The fermented beer, the decay and impurity in the Jewish religion.



Nevertheless, a ritual occasion prohibits not only the consumption of alcoholic beverages, but also any contact with whatever fermented beverage. Jewish Easter requires that participants do not consume any fermented food or beverages during the days of celebration. Fermented food and beverages are considered impure. Is it related to the drunkard's association with defilement suggested by this passage about priests and prophets who forget their mission?

« (7) But they also have erred through wine, and through beer are out of the way; the priest and the prophet have erred through beer, they are swallowed up of wine, they are out of the way through beer; they err in vision, they stumble in judgment. (8) For all tables are full of vomit and filthiness, so that there is no place clean. » (Isaïe 28:7).

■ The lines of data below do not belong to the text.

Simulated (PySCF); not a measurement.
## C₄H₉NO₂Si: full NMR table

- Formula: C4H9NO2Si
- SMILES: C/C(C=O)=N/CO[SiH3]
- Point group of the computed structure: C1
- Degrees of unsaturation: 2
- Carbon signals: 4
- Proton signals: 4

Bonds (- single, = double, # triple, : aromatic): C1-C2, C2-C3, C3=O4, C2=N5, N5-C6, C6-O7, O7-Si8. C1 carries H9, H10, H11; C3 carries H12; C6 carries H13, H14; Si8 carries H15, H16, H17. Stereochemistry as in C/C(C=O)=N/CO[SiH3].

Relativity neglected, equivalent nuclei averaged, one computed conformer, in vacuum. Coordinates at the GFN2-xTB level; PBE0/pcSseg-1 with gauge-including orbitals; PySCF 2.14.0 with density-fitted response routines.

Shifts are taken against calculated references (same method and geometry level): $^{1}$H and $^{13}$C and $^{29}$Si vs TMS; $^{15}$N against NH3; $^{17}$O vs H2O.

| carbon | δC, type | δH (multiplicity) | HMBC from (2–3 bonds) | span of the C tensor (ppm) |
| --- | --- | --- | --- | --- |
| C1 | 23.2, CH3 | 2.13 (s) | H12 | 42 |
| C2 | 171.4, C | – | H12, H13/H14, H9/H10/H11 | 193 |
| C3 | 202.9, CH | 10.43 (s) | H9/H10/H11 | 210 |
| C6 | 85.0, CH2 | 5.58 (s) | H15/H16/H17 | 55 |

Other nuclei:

No, the prescriptions go further. When a Nazarene takes a vow of abstinence to purify himself, he must no longer have the slightest contact, even accidental, with anything that can ferment spontaneously, such as grapes :

« She may not eat of any thing that cometh of the vine, neither let her drink wine or beer, nor eat any unclean thing: all that I commanded her let her observe. » (Juges 13:14). This commandment applies to a pregnant woman of a child destined to become a priest.

And in even more accurate terms, about a Nazarene[1] :

« (1) God spoke to Moses, telling him to (2) Speak unto the children of Israel, and say unto them, When either man or woman shall separate themselves to vow a vow of a Nazarite, to separate themselves unto the LORD (3) He shall separate himself from wine and beer, and shall drink no vinegar of wine, or vinegar of beer, neither shall he drink any liquor of grapes, nor eat moist grapes, or dried.(4) All the days of his separation shall he eat nothing that is made of the vine tree, from the kernels even to the husk. » (Numbers 6:3-4).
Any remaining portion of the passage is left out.